The sardonic, put-upon palace manager Agnes (Andrea Riseborough) hires a “personal water diviner,” the hulking and troubled soldier Herbert Zubak (Matthias Schoenaerts), to follow Elena around with a hydrometer checking potential mold levels everywhere she goes. She wants him around, seeing in his apparent brutishness a kind of embodiment of the “folk” values of her country. But he’s called “the Butcher” by the disdainful minister of finance Susan Goin (Pippa Haywood), because he’s one of the disgraced military men who took part in a massacre of striking miners.
Elena is convinced she and Herbert are meeting in their dreams and have already established a significant relationship, if only he can achieve a “graceful state of mind.”
His survival in his new role, or perhaps an expanded one as Elena’s chief adviser and protector, depends on his ability to decode what she means by that and what, ultimately, she wants from him. But since you can’t go wrong flattering people in power and telling them that they’re enormously courageous and brilliant and great and just need to demonstrate those qualities forcefully to the world, it’s not really much of a puzzler what he needs to do.
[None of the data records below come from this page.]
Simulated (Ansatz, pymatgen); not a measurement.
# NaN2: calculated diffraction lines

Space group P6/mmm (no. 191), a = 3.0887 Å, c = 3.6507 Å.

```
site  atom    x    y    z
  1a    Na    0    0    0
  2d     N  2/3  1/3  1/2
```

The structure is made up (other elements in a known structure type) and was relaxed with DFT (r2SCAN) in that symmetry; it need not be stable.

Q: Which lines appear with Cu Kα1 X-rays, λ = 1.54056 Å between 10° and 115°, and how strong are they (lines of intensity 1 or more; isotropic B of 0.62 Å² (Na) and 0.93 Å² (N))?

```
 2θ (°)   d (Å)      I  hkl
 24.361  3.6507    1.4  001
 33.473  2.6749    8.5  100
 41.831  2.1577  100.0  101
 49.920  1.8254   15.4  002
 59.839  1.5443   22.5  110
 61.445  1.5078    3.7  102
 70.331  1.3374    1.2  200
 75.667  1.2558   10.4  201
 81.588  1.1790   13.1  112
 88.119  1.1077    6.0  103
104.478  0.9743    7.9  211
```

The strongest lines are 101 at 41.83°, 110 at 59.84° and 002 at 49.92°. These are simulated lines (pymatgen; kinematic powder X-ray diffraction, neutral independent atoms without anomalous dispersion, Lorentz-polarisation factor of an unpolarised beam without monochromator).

“You’re nobody,” she tells him, but offers this reassurance: “You are the only one who can tell me what the nobodies want.”
That’s her way of referring to the nation’s citizens. It’s a volatile, irrational, ignorant, desire-based system all around.
Obviously, the series is intended to make us recognize the parallels to our own slowly collapsing empire. I wouldn’t even mention this except it’s so incredible how viewers don’t pick up clues from film and television works frantically signaling, “This is also about us right now.” On social media, I see people complaining that The Zone of Interest gets boring because it keeps showing us repeatedly that the World War II–era Germans sure did suffer from the banality of evil. Just those genocidal Germans, nobody else, certainly not us Israel Defense Forces–supporting, progenocide Americans right here, right now.
Series writer Will Tracy, who claims to read books about crumbling autocracies for recreation, acknowledges that typically “by reading about those sorts of regimes where everything collapses, you can kind of prepare yourself maybe for the same conditions appearing in your own country and in your own life.”
But personally, he also admits that such reading relaxes him:
I also think there’s just something to, you know, when you’re reading about the siege of Leningrad before bed and you turn off the light and rest your head on the pillow, you know, your problems don’t seem so big anymore, do they? . . . I tend to drop right off to sleep.
In short, while I enjoy watching Winslet’s addled grandstanding as the increasingly unbalanced chancellor, I’m not at all sold on the series. There’s the usual lack of politics in this political satire, which is vague about most policies of typical right-wing despots. The Regime so far seems to be a detailed portrait of a lone madwoman in power.
Of course, the series can still pick up steam in episodes to come. There are some intriguing casting choices. Hugh Grant will be playing the previous chancellor, a left-wing challenger to Elena’s authority who’s imprisoned but still dangerously influential. And Martha Plimpton will arrive in the role of the US secretary of state, trying to protect American interests in the region. There are the Central European country’s cobalt mines that would be profitable to control, so at least that episode promises to rip into the United States’ predatory neocolonial relationship to the natural resources in financially struggling countries.
It’s worth taking a look at a few more episodes.